I spend my days listening to “Mommy, can you find this?” Sometimes that is the exact phrase. This. With my son looking at me like I should know exactly what he is talking about. Ten minutes later, after many answerless questions, I have a vague idea. Sometimes.
The house is a mess of small toy parts in every room, wishing they were part of Woody’s crew from Toy Story and had a buddy. They are all afraid of being lost in a black hole for all eternity and mourn the loss of their fallen friends each time we talk about why shiny take and play Thomas is still MIA. (Personally I suspect he got smart and ran away, lucky bastard).
So the house is a mess, the kid refuses to clean, and the parents are too wiped of energy to care most days. To find anything is a search and rescue mission. Cue the suspense music. It requires a flashlight, night vision, a stick (thank you cat toys) to get under the couch, a crying kid, and a bottle of vodka.
Let me rephrase. This is what is required to attempt to find anything. The crying kid, complete with stomping feet, is what happens when the parents wave the white flag.
I am plotting my revenge. My son is currently an only child. Which means he will be responsible for me, alone, when I am old and cranky. I can picture it now:
Old me: I need you to find something for me.

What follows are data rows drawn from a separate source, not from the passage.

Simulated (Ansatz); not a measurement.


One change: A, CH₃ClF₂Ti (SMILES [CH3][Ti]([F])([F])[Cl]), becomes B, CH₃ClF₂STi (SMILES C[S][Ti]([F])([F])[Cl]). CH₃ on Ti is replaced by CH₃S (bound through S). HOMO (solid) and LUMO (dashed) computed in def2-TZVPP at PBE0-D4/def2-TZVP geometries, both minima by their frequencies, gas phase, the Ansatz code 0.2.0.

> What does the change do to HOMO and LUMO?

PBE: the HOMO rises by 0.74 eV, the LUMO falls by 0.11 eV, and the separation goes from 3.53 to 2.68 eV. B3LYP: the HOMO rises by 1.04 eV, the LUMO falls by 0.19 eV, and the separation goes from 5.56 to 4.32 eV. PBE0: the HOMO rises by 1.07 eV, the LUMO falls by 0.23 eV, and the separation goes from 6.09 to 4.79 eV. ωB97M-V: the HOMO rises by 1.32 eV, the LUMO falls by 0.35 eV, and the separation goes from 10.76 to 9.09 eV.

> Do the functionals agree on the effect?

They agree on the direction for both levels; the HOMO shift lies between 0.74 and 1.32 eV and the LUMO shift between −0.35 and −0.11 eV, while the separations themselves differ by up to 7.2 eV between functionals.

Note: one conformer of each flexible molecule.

Adult son: on the Internet (or whatever high speed information gadget that will be surgically implanted by then)?
Old me: No… In my room.
Adult son: Mom, I am not there right now.
Adult me: Then get over here and help.
Twenty minutes or so later, when he finally arrives, I will send him on a wild goose chase around the house. For an item I know exactly where to find.
He’ll think I’m suffering from dementia. I’ll know better.
Or I will have memory problems, and he’ll find this and call my bluff. I better have another child. As backup. Just in case.